Course Outcomes

This customer service course for government service providers will:

  • Outline the importance of good customer service in the public sector.
  • Provide several frameworks for understanding and applying communication skills during service interactions.
  • Suggest best practices for interacting with customers in person, online, or over the telephone.
  • Give concrete advice for handling tough customer interactions.
  • Recommend ideas for reducing service stress. 

Course Overview

In the public sector, often the service provider is the only game in town and customers can’t go somewhere else. For that reason, people working in a service capacity for the government must provide good service. This virtual training program is a three-segment offering that outlines the skills anyone serving customers in the public sector must understand and apply. The program can be run as a full-day session with extended breaks or spread across several days.
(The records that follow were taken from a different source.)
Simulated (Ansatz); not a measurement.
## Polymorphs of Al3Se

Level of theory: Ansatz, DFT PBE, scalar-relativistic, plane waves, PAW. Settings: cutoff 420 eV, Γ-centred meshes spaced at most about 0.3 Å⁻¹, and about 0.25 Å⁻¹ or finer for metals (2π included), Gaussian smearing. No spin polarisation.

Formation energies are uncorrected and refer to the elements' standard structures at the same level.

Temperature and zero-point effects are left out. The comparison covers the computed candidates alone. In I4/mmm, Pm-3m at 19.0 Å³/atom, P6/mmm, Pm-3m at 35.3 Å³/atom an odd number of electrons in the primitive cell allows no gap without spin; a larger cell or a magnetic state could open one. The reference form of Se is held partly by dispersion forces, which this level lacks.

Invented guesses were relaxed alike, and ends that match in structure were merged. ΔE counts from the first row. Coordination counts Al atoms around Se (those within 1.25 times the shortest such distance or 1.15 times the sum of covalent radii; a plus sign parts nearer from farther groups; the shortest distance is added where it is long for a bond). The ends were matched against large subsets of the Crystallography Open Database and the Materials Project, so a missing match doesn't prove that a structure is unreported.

Note: We offer a similar program in an in-person onsite format called Citizen Service: Customer Service and Communication Skills for Government Employees.

Segment One Objectives

At this session’s conclusion, participants should be able to:

  • Explain how service in the public sector differs from service in the private sector.
  • Apply the LEAP model to their service interactions.
  • Discuss the communication cycle and how it impacts the customer service process.
  • Take steps to build rapport and trust with customers.
  • Demonstrate active and reflective listening skills.
  • Differentiate between aggressive, passive, passive-aggressive, and assertive communication.
  • Adopt an assertive communication style.

Segment Modules

  • Government Service Basics: How the Public Sector Is Different
  • The Currency of Communication: Skills for Building Rapport and Trust
  • Active Listening: Showing You Understand
  • Four Approaches to Communicating: The Assertiveness Advantage

Segment Two Objectives

At this session’s conclusion, participants should be able to:

  • Discuss six components of body language.
  • Identify the meaning of common nonverbal messages.
  • Match another person’s body language.
  • Explain how a service provider’s appearance can influence messages.
  • Describe five elements of voice tone.
  • Follow best practices for communicating via telephone and email.
  • Adopt customer-centric language.
  • Follow a three-step process for diplomatically disagreeing.

Segment Modules

  • Nonverbal Messages: What Isn’t Said Says
  • Telephone and Email Etiquette: Manners Matter
  • Linguistic Landmines: Getting Language Right
  • No or Not Now: Diplomatically Declining and Disagreeing

Segment Three Objectives

At this session’s conclusion, participants should be able to:

  • Recognize the signs of an angry or agitated customer.
  • Follow a seven-step process for de-escalating tough situations.
  • Avoid red-flag words and phrases.
  • Adjust words, tone, and body language to diffuse tough situations.
  • Take a time-out.
  • Respond professionally to abusive customers.
  • Practice strategies for managing stress.

Segment Modules

  • Tough Times: Dealing with Difficult Customers and Situations
  • Tactics for Getting on Track: Recognizing and Defusing Anger
  • Stress Management: Maintaining Perspective and Dealing with Negativity

By the conclusion of this course, participants should be able to apply tools, tactics, and tips for providing good customer service in the public sector.